Restraint is a Good Thing, Audrey

I really liked Audrey Niffenegger’s first book, The Time Traveler’s Wife, in large part because I felt like Niffenegger had been given the space and freedom to indulge herself and write something big, romantic and dramatic.

But if The Time Traveler’s Wife succeeded for those reasons, Niffenegger’s follow-up, Her Fearful Symmetry stumbles because of them.

I wouldn’t have picked up this one if I didn’t like Niffenegger’s propensity for the shamelessly dramatic, intensely passionate, or outright strange. But those elements function best if they’re tempered with a dose of reality. They need contrast to be fully appreciated.

At least The Time Traveler’s Wife had a few realistic characters and was set in contemporary Chicago. Her Fearful Symmetry takes place on the edge of a sprawling Victorian cemetery in London and is populated strictly by historical researchers, eccentric cemetery caretakers, and other improbable figures. It’s technically set in the present day, but with how often Niffenegger has characters poring over Victorian texts and pondering poetic gravestones in settings Edgar Allen Poe would have found a bit overwrought, Her Fearful Symmetry sits uncomfortably between historical fiction and a modern novel.
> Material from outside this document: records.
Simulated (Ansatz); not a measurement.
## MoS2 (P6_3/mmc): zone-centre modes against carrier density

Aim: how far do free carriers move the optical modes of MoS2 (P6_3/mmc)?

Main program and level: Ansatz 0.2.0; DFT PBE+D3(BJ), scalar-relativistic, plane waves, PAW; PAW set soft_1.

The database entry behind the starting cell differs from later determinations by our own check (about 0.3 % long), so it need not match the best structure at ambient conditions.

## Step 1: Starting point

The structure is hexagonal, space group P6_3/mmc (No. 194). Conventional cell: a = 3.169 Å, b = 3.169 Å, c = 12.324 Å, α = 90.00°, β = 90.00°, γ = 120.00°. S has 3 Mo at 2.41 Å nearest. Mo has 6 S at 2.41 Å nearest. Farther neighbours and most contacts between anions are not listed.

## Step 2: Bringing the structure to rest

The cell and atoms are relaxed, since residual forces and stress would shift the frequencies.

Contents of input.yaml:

I would feel less confident in this assessment if it weren’t for its hurried ending. After two-hundred pages spent sensing ghosts and half-resisting ill-advised romances at leaisure, we’re suddenly rushed through a finale. The change in pace is so abrupt it made me wonder if Niffenegger’s editor told her she couldn’t go over a certain page limit and had to wrap it up.

If that’s the case, I wish that editor would have been even a little more strict. Sure, give us unnerving twins, but maybe don’t make them borderline incestuous. Give us a cemetery, but don’t spend quite so much time there. And unusual characters are great, but mix them in with a few more normal ones.